Ask the Mercedes-Benz fans why they love the brand and they will say it’s for their excellent coupes and high-performance sports car. In fact, ask Mercedes-Benz why they love their brand and you’ll probably get the same answer.
Mercedes-Benz Classic is set to make an impression at the 2015 Retromobile exhibition held in Paris and in order for that to happen, they’ve selected a few key models ready for display during the 40th edition of the show which takes place between the 4th and the 8th of February.
First one on the list is the Mercedes-Benz 540 K Streamliner an aerodynamic example of what Mercedes-Benz was capable of in the 1930s. With its aluminium body’s flowing lines and low silhouette, minimal sources of disturbance on its surface and underbody cladding, the Streamliner had an very low drag coefficient (Cd value) of 0.36.
The car was fitted with a inline-eight 5,401 cc engine delivering 115 hp or 180 hp with belt-driven supercharger. The car’s top speed was rated at about 185 km/h
Another classic star set to make an appearance on the Parisian stage is the legendary Mercedes-Benz 300SL racing prototype. Thanks to direct petrol injection, this new racing sports car (and by new we mean new in the 1950s) had access to 215 hp for the 1953 season, a good 40 hp more than before.
Although it was not used for racing (planning a return to Formula 1 in 1954 tied up all related capacity), this vehicle was an important intermediate step on the way to series production of the 300SL sports car, according to Mercedes-Benz.
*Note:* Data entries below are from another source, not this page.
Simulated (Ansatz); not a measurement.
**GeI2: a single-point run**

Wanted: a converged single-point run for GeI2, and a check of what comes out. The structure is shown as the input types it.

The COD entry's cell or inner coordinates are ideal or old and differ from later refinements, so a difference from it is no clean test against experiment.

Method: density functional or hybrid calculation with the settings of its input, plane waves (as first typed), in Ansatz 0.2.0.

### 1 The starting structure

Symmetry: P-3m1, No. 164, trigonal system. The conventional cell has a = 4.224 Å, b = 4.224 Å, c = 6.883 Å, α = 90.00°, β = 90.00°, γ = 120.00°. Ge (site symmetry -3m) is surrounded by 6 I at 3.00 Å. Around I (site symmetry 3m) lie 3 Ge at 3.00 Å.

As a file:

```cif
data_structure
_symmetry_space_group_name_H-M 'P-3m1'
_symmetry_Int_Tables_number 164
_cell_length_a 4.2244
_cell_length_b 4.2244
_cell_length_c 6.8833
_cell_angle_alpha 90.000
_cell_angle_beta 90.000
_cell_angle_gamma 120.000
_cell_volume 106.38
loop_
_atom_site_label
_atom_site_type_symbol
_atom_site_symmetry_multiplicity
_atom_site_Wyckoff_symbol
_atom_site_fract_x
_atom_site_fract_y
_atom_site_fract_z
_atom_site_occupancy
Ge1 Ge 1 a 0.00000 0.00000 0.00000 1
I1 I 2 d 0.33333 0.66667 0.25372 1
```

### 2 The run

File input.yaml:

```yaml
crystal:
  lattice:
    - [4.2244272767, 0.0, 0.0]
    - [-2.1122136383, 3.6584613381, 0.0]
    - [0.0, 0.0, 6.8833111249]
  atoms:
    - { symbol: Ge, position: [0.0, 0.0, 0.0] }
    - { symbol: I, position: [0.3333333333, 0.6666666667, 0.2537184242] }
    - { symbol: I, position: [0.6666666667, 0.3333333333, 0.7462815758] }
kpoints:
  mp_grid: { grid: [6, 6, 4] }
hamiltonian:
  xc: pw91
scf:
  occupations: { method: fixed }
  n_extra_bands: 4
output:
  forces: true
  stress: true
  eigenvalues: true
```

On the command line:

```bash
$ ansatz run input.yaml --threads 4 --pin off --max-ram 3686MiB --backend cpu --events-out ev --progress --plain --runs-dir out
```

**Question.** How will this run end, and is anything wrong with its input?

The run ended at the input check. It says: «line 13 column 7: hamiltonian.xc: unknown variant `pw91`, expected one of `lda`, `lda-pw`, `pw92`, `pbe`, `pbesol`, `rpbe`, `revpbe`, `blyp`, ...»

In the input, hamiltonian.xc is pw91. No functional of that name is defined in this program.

Last but not least in the classic department lies the Mercedes-Benz C111-II experimental vehicle, unveiled for the first time at the Frankfurt Motor Show in September 1969. An extreme wedge shape, gullwing doors and a glass-fibre-reinforced plastic body were among the most important features of the C111-II.
The futuristic sports car was powered by a three-rotor Wankel engine with an output of 280 hp, allowing it to reach reach a speed of up to 270 km/h. The following year, the revised C 111-II version was shown at the Geneva Motor Show – except now with a four-rotor Wankel engine delivering 350 hp. This version could accelerate from 0 to 100 km/h in 4.9 seconds and reach a top speed of 300 km/h. Remember, it was 1970.
Past and present manage to somehow collide when it comes to Mercedes-Benz, which means that visitors will also get to see the AMG GT and the Mercedes-Benz S63 AMG Coupe, probably as a reminder of where the Stuttgart-based company stands today in terms of technology and innovation.